Parallelism

Quote

“The real problem is that programmers have spent far too much time worrying about efficiency in the wrong places and at the wrong times; premature optimization is the root of all evil (or at least most of it) in programming.”

– Donald Knuth “The Art of Computer Programming”

Get everything works fine before adding parallelism

Flynn's Taxonomy

Software vs. Hardware Parallelism


Hardware	Serial	Single program on Intel Pentium 4	OS on Intel Pentium 4
Hardware	Parallel	Single program on Intel Core i7	OS on Intel Core i7

Choice of hardware and software parallelism are independent
Flynn's Taxonomy is for parallel hardware

Single Instruction/Single Data Stream (SISD)

Sequential computer that exploits no parallelism in either the instruction or data streams
Examples of SISD architecture are traditional uniprocessor machines

PU is Processing Unit

Single Instruction/Multiple Data Stream (SIMD)

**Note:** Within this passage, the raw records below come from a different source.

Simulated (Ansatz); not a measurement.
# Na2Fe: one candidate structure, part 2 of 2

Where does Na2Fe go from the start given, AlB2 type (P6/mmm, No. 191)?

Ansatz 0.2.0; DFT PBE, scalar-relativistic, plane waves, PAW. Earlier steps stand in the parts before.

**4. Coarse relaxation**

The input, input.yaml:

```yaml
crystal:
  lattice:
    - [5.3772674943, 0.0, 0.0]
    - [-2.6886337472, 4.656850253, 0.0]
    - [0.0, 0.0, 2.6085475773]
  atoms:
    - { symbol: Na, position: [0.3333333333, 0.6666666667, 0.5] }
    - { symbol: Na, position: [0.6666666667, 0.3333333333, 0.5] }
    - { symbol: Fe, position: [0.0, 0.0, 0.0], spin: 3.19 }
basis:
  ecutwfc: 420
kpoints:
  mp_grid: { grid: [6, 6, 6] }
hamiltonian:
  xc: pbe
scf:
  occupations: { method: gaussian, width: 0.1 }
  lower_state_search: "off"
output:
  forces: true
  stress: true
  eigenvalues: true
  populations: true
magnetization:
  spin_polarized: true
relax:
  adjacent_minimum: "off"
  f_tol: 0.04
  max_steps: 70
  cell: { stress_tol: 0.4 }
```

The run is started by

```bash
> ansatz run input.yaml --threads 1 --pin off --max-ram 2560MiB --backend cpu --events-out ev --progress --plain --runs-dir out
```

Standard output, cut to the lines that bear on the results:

Computer that applies a single instruction stream to multiple data streams for operations that may be naturally parallelized
- e.g. SIMD instruction extensions or GPU

Exploiting Data Parallelism

Web RGB format only takes 1 byte for each color, even with transparency, it only takes 4 total bytes, and each byte can be operated alone. So Web color processing can take the advantage of data parallelism by spliting the word up into 3 parts and handle them in parallel.

MIMD

Multiple autonomous processors simultaneously executing different instructions on different data
MIMD architectures include multicore and Warehouse Scale Computers

Conclusion

Flylnn's Taxonomy


Instruction Streams	Single	SISD: Intel Pentium 4	SIMD: SSE instructions of x86
Instruction Streams	Multiple	MISD: No example	MIMD: Intel Xeon e5343 (Clovertown)

SIMD and MIMD most commonly encountered today
Most common parallel processing programming style: Single Program Multiple Data (“SPMD”)
- Single program that runs on all processors of an MIMD
- Cross-processor execution coordination through conditional expressions (will see later in Thread Level Parallelism)
SIMD: specialized function units (hardware), for handling lock-step calculations involving arrays
- Scientific computing, machine learning, signal processing, multimedia (audio/video processing)

SIMD Architectures

Data-Level Parallelism (DLP)

Executing one operation on multiple data streams

Example:

python

[c[i] * x[i] for i in range(0, n)]

Sources of performance improvement:
- One instruction is fetched & decoded for entire operation
- Multiplications are known to be independent
- Pipelining/concurrency in memory access as well
To improve performance, Intel's SIMD instructions
- Fetch one instruction, do the work of multiple instructions
- MMX (MultiMedia eXtension, Pentium II processor family)
- SSE (Streaming SIMD Extension, Pentium III and beyond)

XMM Registers in SSE

XMM Registers are extra hardware to support Intel SSE extension.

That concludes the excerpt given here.